Go fast enough and something or someone will slow you down.
The past few months, I’ve found that detaching from my chaos comes with it’s own discomfort. Without mayhem to cling to, I find that I’m helplessly lost. I’m unaccustomed to ease. And, letting go of heartache is, in itself, a melancholy practice. My mind goes static. I forget why I’m here. I long for whiskey. So, seeking solace, I return to my war stories — reminders that ease is a gift, not a punishment.
A year before I got sober, I sat across from Kevin, a friend and fellow drunk. We passed a 1.5 liter bottle of shitty chardonnay back and forth. It was a wet, cold night. The wine was warm. I remember the black and yellow label, peeling up from the bottle at its edges. Kevin’s apartment felt eerie — haunted. The air was musty and stale. Every table, counter, and bookshelf was littered with wine bottles, beer cans, and children’s toys.
We sat there, without pretense, miserable in our cups. I mourned my failed relationship, and he, the collapse of his family. The sorrow was palpable. There was nothing to say to each other. So, we drank.
When the wine was gone, we sulked out into the rain. We walked to a local bar that had Friday night karaoke and found a table with some fair-weather friends. We drank whiskey until we couldn’t see. I remember belting out Janis Joplin’s “Piece of My Heart” at the top of my lungs, doubling over after the the final note, unsure if I was going to cry or be sick.
When the bartender announced last call, Kevin and I shared a familiar glance — the well was dry. We shuffled with sunken shoulders to the door, too drunk to walk. I tripped over my own soggy boots. Kevin stumbled beside me, in an attempt to keep me upright. The rain fell hard on us both and I remember my jacket felt heavier with each clumsy step.
Half way home, I tripped and fell over a raised speed bump in the middle of a quiet street. My hands hit the asphalt hard. I rolled onto my back and let my spine arch over the raised curve in the road. The rain fell down in fat drops, each one drawing a straight line from the sky to my face. Kevin, now feet ahead, doubled back to help me.

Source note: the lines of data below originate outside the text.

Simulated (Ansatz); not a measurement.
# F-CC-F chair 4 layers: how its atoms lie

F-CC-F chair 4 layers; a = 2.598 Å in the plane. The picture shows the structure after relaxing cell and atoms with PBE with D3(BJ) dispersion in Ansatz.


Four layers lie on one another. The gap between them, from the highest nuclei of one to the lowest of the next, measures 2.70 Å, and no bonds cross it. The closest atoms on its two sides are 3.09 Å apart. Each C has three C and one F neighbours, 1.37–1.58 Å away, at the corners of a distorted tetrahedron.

“Just leave me here. I want to die.” — I remember how the words felt inside my mouth before they escaped my lips like black vapor. I had been too drunk to be dramatic — I meant it.
“Come on Sarah, get up.” Kevin’s voice echoed in my head as if we were inside a tunnel. He pulled at my arms. No use — I was dead weight. The world slowed, and then, it went dark.
The next morning I woke, strewn across my bed. My hands were bloody and scraped. My jeans clung to my legs, filthy and wet. In the mirror, my arms were freckled with red and purple bruises. Kevin had dragged me home. I walked into my living room, every bone and muscle — pulled and sore. Kevin slept, with a peaceful expression, on the couch under my blue afghan. His face was soft and still and, for a moment I likened him to an angel — then, I walked into my bathroom to find he had vomited in my sink, on my floor, and in my bathtub.
When I first got sober, I thought about Kevin a lot. Before I went to rehab, we’d grown apart. Our messes were too big to coexist together. I worried for him. I often entertained the idea of leaving a 12-Step pamphlet in his mailbox. But, I never did.
A few months back, while flicking through photos on Instagram, I was greeted by Kevin’s face. Bright eyes replaced his sunken ones. His skin shone bright and pink, not the sickly, sallow yellow I remembered. He smiled, an honest smile, unlike any we’d exchanged between chugs of wine. He held his beautiful, blonde son close to his chest. Content. Happy. In the next photo — his “6 Month” 12-Step sobriety chip was proudly displayed.
Sometimes, I see Kevin in the supermarket with his son. We don’t say hello — we just smile. There were no words back then, and so it remains. It is unspoken. We both know something now that we hadn’t back then — Ease.
There will always be speed bumps. Sometimes you will trip, sometimes you will get up on your own, and sometimes you will be dragged home by the arms. But, there is a lesson in the delay. A chance to lay there with your back on the asphalt and your eyes to the sky.
It is on our darkest road that we are called to order. Listen for it. On the hard days, I can still hear him — “Come on Sarah. Get up.”